A loyal reader noted recently that I often tell stories about "my olde friend" or I begin a tale with "a friend of mine was going to the park the other day when.....".

My curious friend noted that I seemed to make most of my "friends" anonymous on my blog and she wondered if there was a reason for that. First, guilty as charged. I guess I should have used the O.J. mugshot here.

I do protect my sources and my friends by making most of my stories generic. I don't want to embarrass anyone in my little blog and quite frankly not everyone wants to be as 'out' as I make myself in my posts. In fact, this blog is a bit of an "outing experiment" for me. I have been protective of myself for most of my life. I don't tell stories about me and I haven't been personally in depth with most of my acquaintances. So for the past three years I have been slowly opening up on these pages.

When we wrote the Matusow book, we struggled with which names to keep and which to change. The obvious "I did some meth with _______" were easy changes, but the girlfriends and strippers were not always so obvious. At some point we got confused and didn't know if Kim was Kim or a pseudonym we had made up. It took us the better part of a three day weekend to get all the names straightened out and the guilty protected.

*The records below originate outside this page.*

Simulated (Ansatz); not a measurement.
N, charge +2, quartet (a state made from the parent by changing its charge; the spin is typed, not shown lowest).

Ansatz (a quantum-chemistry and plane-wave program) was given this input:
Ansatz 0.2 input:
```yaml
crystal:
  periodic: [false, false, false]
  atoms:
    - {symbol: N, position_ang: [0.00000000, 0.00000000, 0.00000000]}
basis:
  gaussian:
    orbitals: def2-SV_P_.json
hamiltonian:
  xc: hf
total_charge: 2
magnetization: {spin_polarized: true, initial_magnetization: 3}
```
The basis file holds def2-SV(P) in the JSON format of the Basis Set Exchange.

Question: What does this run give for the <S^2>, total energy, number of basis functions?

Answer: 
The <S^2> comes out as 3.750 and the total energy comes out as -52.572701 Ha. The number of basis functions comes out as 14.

In my current semi-autobiographical, demi-fictional novel/tell-all, I am using the real names of friends, enemies and lovers in the drafts. When I get the completed work ready for a publisher I am going to give everyone the opportunity to vote. You will get to say "me" or "not me" and then I will change the names of all the cowards. Until then, if I disappear, someone had better delete the manuscript. You can find it on this laptop in the "RtM" folder.

As for the blog, I will continue to tell my "friend" stories, but I think I will start numbering them. Something like: "My olde friend #32 was having a dustup with his 24 year old girlfriend when....." Those of you who are regular readers will get the inside joke. Once I am a ridiculously famous author, the late comers will have to read back all the way to March of '10 to get the insider insight.

Until then: "An olde friend (#16) walked into a bar. He spots my other olde friend (#23) slouched in a chair by the juke box. Friend #23 looks at friend #16 and says: 'Did you have to bring the gerbil?'"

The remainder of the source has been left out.